Martin Guzzlewit – what the Dickens is that?

Oliver Twiss, Barnaby Budge, Nickelas Nickelbery, Martin Guzzlewit...no, these are not spelling mistakes but the actual titles of books published in the mid-nineteenth century.

In carrying out research for a new book about publisher and early press baron Edward Lloyd, Professor Rohan McWilliam of Anglia Ruskin University (ARU) has found that many people’s first encounter with Charles Dickens wasn’t through the great novelist’s own work, but through one of the many cheap copies published by Lloyd in the 1840s.

Even while The Pickwick Papers and Oliver Twist were still being serialised by other publishers, Lloyd’s own writers were churning out plagiarisms which used Dickens’ own characters and plots.  And although they were produced quickly to “cash in” on Dickens’ soaring popularity, they were not flimsy works; Oliver Twiss is longer than Dickens’ original.

Professor McWilliam, who specialises in the history of Victorian Britain, said: “These cheap imitations were simply written to cash in on Dickens’ fame.  Dickens was outraged that other authors and publishers were making money from his creations, but he was unable to get a judge to ban them.

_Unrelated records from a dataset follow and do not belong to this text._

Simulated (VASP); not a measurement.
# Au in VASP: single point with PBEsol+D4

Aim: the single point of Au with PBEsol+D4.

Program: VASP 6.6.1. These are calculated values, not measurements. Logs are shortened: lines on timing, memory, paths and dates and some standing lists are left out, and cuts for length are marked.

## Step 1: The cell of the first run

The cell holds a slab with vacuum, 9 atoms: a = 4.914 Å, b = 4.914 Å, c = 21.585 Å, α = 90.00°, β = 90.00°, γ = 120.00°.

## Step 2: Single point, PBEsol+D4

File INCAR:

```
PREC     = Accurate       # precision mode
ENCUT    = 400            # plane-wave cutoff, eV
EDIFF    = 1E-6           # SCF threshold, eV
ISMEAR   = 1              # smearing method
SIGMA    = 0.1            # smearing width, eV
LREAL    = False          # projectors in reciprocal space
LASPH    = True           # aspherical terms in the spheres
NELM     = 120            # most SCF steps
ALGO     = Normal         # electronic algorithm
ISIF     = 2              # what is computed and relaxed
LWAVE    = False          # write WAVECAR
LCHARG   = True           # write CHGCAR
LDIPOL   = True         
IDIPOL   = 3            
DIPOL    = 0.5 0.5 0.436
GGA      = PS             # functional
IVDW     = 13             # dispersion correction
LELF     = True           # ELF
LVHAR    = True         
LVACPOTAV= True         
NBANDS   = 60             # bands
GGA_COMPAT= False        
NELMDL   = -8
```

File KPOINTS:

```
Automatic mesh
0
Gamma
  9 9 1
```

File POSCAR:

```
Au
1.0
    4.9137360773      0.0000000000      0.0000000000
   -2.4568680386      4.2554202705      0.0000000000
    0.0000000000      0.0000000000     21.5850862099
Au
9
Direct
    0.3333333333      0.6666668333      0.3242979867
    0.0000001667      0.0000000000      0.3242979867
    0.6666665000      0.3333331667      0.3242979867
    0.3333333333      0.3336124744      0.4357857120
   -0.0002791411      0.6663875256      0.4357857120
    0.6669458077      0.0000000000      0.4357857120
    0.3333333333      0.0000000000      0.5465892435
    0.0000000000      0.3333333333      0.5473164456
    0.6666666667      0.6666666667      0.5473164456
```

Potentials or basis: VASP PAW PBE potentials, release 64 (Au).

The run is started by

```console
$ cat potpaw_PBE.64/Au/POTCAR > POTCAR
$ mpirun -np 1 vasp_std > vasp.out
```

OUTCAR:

“What’s particularly interesting is that many Victorian readers may have first encountered Dickens not through his own work, but through one of these imitations.  There were many titles produced, which indicate that they were incredibly popular.  And in some ways the plagiarisms could be seen as the original form of fan fiction, as they took familiar characters and did different things with them.”

From his publishing house just off Fleet Street, Lloyd was one of the key figures in shaping popular culture of that time.  Lloyd helped create the first mass readership for popular fiction by issuing “penny dreadfuls” aimed at the working class.  Sweeney Todd was introduced for the first time in a Lloyd-published novel.  So was the character of Varney the Vampire, who almost certainly influenced Bram Stoker’s Dracula.

Professor McWilliam continued: “When we think of the 1840s, we think of the publication of major novels such as Jane Eyre and Vanity Fair.  The reality is that many readers were as likely to be consuming shockers issued by Lloyd such as Ada the Betrayed.  The publisher told his illustrators, tasked with knocking out lurid pictures to accompany his publications: ‘There must be blood...much more blood!’”

Lloyd was also the original press baron.  Lloyd's Weekly Newspaper was a Sunday paper aimed at the working class, and went on to become the first newspaper to sell a million copies.  It used a formula of employing lurid true crime and sensation to sell copies, making it a predecessor of the “red top” tabloids.

And he innovated in new technology. Lloyd was responsible for introducing the Hoe rotary press to Britain, which made it easier and cheaper to print large numbers of newspapers.

“Lloyd really should be much better known as he was a key figure in the emergence of newspapers and popular culture in Britain, but his reputation failed to live on following his death in 1890,” added Professor McWilliam. “Although his publications have little literary merit, hopefully our book shows that Lloyd’s overall achievements deserve much greater recognition.”

Edward Lloyd and His World: Popular Fiction, Politics and the Press in Victorian Britain, co-edited by Sarah Louise Lill and Rohan McWilliam, is published by Routledge.